I just spent some time in this beautiful beach town in Tulum, Mexico. The first day I got to TuIum, I was tired from a 5am flight. By the time I got to my hotel I was STARVING and had not had enough coffee- coffee is life. And I arrived at my destination and checked in, and handed the staff my bags. And walked directly outside to the oceanfront sitting/ restaurant area. And I sat in the most beautiful place to in the word- tables with non-obstructed ocean views inches away from stepping into the sand and I was ANNOYED.
Annoyed that the servers were moving very very slowly. “Why is this taking forever to even get a menu? Haven’t they noticed me?” I was annoyed in utter paradise for a SOLID 15-20 minutes. And then I ordered my lunch and was annoyed even more. “this is so disorganized” I thought. I had purchased the breakfast, lunch and dinner accommodations for this trip. I had checked in. “Didn’t they know?” I had worked so many damn hours to be able to pay for this. “I’m HUNGRY”. (Disclaimer, I do not express this outwardly because one of my #1 tenants in life is to never be mean to service people).
And then privilege came slamming into me. And the busyness of Chicago came slamming into me. And the rapid pace of how I currently live my life came slamming into me. And then I had an epiphany. The lightbulb moment. The “you’re annoyed because life is teaching you a lesson right now” moment.
Oh, “this is how it is here”. People are RELAXED. They don’t NOT care, they’re actually very kind and courteous despite my terrible attempt at Spanglish (why didn’t I learn more before I came and listened to Audible?). The waitstaff smile, they move softly and gingerly like they’re actually ENJOYING the moment. Ah, this is actually what life is about.
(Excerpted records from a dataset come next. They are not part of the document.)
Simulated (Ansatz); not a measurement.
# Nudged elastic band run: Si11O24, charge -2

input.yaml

I looked at the ocean. I closed my eyes. I listened to the waves, I felt the sun, I felt the breeze and listened to the sounds and held the image of the cerulean blue water in my minds eye. And I could literally feel ALL of Chicago slip away. All of it. Every little piece.
That doesn’t mean that the rest of the trip was without my ego getting in the way. The judging, the discerning. I like this or I don’t like that. Or the second massage was better than the first one (ridiculous, right?). Or those yoga teachers are better than THAT one (it was a wellness retreat). I like this hotel guest and that one annoys me. This centoe is better than this one (also ridiculous). We do it ALL THE TIME when you start to notice. We are constantly comparing. And it took me a LONG time to not do an internal comparison often.
How many people do that? Her car is better than mine, their house is better than mine, she’s skinnier. When you start to notice HOW MANY TIMES a day you do this judging/ comparing/ discerning thing, it’s quite shocking. The point is that when you’re doing this or wishing that things were different- you are not present. Simple as that. You’re not able to enjoy the moment. You’re not able to close your eyes and listen to the ocean.